While a report released Sept. 13 shows falling interest in attending graduate business school, more international students are pursuing M.B.A.s in the United States this year than last.
For the 2011-2012 school year, about two thirds of U.S. graduate business programs reported receiving fewer full-time M.B.A. applicants to their two year programs, according to the Graduate Management Admission Council's 2011 Application Trends Survey. But about 45 percent of those applicants were international students, up from 39 percent last year.
[Read more about findings in the GMAC 2011 report.]
In April, a separate study by the Council of Graduate Schools found that 4 percent more international applicants applied to business school in 2011 than in 2010.
[See which MBA programs received the most applications.]
Applying to business school, a detailed process that incorporates proven testing skills and a solid track record, is tough enough for most American students. The complicated process can seem even more exacerbated for international applicants who are trying to complete the task from overseas.
[Understand terms with the U.S. News Higher Education Glossary.]
"The most common question is simply, 'What do I have to do?'" says Huijia Phua, a Yale University graduate student from Singapore who cofounded UNIcq, an international peer resource network for prospective Ivy League applicants. "For graduate students coming from other countries, they might not have a guidance counselor. They're literally doing this on their own."
The application process will vary by school, so it's always best to check with the admissions office of the school you're interested in before you apply. Still, there are a few universal notes international students who hope to study business in the United States should keep in mind:
1. Prioritize your testing weaknesses. For Jeff Liu, the GMAT and TOEFL exams posed challenges he had never faced in China, where he was educated.
"We think in a different system," Liu explains. "I practiced a lot to try to get used to the American way to take a test."
Make sure to allocate enough study time to master the GMAT. (This study timeline might help.) Put yourself in time sensitive situations, recommends Wilson Chan, cofounder of UNIcq, and take each practice test as seriously as you would the real exam.
If you're really struggling, consider a new alternative: the GRE, the U.S. screening exam used for most other graduate degree programs.
More than half of all business schools now accept GRE scores as an alternative, according to a recent study by Kaplan Test Prep. It's a shorter exam that more heavily tests vocabulary than logic—though this could pose a different challenge to non-native English speakers.
[Read more about the differences between the GRE and the GMAT.]
Like the GMAT, the GRE may require a lot of practice.

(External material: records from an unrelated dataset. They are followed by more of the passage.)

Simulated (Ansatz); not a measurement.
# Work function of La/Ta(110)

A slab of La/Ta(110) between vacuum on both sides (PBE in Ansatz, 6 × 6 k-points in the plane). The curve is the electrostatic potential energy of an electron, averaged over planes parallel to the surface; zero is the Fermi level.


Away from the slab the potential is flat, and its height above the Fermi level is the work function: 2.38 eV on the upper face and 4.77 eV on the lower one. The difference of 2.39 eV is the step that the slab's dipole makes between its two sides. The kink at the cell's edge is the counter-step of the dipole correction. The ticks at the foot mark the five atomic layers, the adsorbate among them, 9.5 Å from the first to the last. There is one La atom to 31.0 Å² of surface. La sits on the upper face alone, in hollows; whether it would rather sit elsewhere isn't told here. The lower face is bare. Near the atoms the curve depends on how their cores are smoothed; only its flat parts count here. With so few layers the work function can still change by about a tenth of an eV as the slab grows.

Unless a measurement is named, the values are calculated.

"Prepare way in advance, and do it every day consistently," recommends UNIcq's Phua, who, after much practice, scored a 790 out of 800 on her verbal GREs. "You can't just say, 'I'm going to take the GRE tomorrow.'"
Keep in mind that, depending on English proficiency, applicants may also be required to take the TOEFL examination.
2. Seek out peer resources. Though the increasing number of graduate students may seem daunting, international M.B.A. applicants can take comfort in the fact that most likely there have been foreign students who have already forged paths at the prospective school and who may be able to offer support. Connecting with them, however, can be challenging.
"One key issue that many students face is finding a credible person, preferably someone who's international and has been through the same process that can share his or her experiences," says Unicq's Phua. "It's difficult to find, because you go on forums; you try to stalk people on Facebook; and it's a tough process."
Such was the impetus for UNIcq, which Phua founded with partner Chan in June. The organization aims to provide support to prospective international students who hope to attain any level of education in the United States Currently, the network provides guidance for applicants to Cornell University, Yale University, Massachusetts Institute of Technology, Stanford University, the University of California—Berkeley, and the University of Pennsylania, though it hopes to expand its base of mentors.
Informal counselors guide students through broad, initial questions ("How do I reach my dream school?") and offer more detailed tips as the application process progresses. (Learn meditiation before taking a standardized test, Phua suggests.) They also provide counseling for common pitfalls for international applicants, such as a tendency to be too humble in personal essays, as Asian students are typically trained, rather than writing proudly and effectively about individual achievements to U.S. admissions counselors.
"There are many difficulties around this journey," Phua says. "We really want to reach out to international students so that they don't have to go through the same pains and troubles that we did."
3. Cover all your bases. A business school application isn't the only paperwork required to come to the United States At the University of Dayton School of Business Administration, counselors are now helping direct international applicants through the visa application process as well. Securing a visa is a crucial part of the process that ensures international students can arrive on campus, says the school's executive director of enrollment strategies, Molly Wilson.
"The visa can be one barrier for [an accepted student]," Wilson says. "They like us; we like them, but there's another outside entity that actually plays a role in whether or not they can actually come."
This type of practical guidance is increasingly common, she adds, as more schools seek to attract international applicants. That's now a concerted effort at the University of Dayton, where international student enrollment in the M.B.A. program has increased 72 percent since 2005.
"We all grow up in our own little bubble," Wilson says. "[International students] provide us with a much broader sense of understanding about people, about cultures, and about attitudes. It really makes the entire university campus more well-rounded and globally minded."